Thursday, May 17, 2012

Gamifying Programming?

I have a friend who is a teaching assistant in a local college. She teaches introductory programming courses, mostly to eager and not-so-eager 18 year olds. She's been working on engaging her students more, worried about the dropout rates from the Computer Science program.

So we were spitballing about the problem. And a lightbulb came on:
Let's gamify programming!

"Gamification" is - at least in the circles I move in - the hot trend of 2010-2011. Anything and everything is gamified, it seems. Shopping, fitness, training, surveys: you name it, it's probably been gamed. Gamification at its heart is simply applying the techniques of games to other systems. It usually means adding scoring or points, progress bars, leader boards or other challenges.

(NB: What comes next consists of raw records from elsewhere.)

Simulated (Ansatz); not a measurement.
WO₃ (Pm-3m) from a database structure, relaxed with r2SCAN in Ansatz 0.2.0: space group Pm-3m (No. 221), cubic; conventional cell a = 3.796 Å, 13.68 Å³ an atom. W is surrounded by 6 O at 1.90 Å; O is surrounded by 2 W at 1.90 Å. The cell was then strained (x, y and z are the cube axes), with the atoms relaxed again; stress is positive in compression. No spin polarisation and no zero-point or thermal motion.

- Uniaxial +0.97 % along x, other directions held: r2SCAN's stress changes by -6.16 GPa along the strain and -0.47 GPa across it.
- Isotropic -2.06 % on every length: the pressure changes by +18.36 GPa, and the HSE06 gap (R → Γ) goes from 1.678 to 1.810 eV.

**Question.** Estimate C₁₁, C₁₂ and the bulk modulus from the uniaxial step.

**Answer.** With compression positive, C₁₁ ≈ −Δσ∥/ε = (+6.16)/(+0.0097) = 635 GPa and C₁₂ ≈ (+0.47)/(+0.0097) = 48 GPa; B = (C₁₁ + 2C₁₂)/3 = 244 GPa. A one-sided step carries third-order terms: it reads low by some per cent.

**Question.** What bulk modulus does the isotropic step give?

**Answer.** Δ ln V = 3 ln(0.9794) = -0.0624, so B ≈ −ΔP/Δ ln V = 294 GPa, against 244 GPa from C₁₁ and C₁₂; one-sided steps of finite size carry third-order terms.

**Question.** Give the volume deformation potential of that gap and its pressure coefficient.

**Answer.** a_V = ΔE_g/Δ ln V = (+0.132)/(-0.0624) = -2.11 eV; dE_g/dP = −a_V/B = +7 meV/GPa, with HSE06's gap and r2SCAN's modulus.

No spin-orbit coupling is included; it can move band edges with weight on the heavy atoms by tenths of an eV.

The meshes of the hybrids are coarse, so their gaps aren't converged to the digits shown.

So let's gamify programming? Woo hoo! How would that work?

We were throwing out ideas like this:

  • Points for shorter methods (rather than thousand line methods of doom)
  • Leader boards for writing programs that accomplish their tasks faster
  • Teaching test driven development (red-green-refactor is totally a game)
It's all nice, but really, for me, programming was already kind of a game. It's just a different kind of game. Anyone remember Black & White?
Black & White was a strategy game that came out in 2001. It was a hugely ambitious game, in which you controlled villagers and a creature, and you had the power to make the creature good or evil (cue maniacal laughter here). Writing software is so much like playing that game, even without gamification elements.  Both things are immersive: I look up and discover that three hours have passed in the blink of an eye, and I have either a creature, or some new feature. It's frustrating: the game was hugely buggy, and writing code can sometimes mean intense effort to come up with.... 2 lines of code (woo too!). Both the game and the programming gives me a god-like feeling: in both the game and the code YOU made that happen (more maniacal laughter). 

I can't really get excited about gamifying software development because to me it's already fun in many of the same ways games are. Maybe that's just me.

But would you gamify programming? If so, how would you do it?


  1. I recently discovered Codecademy and am addicted.

  2. Project Euler does this to some extent.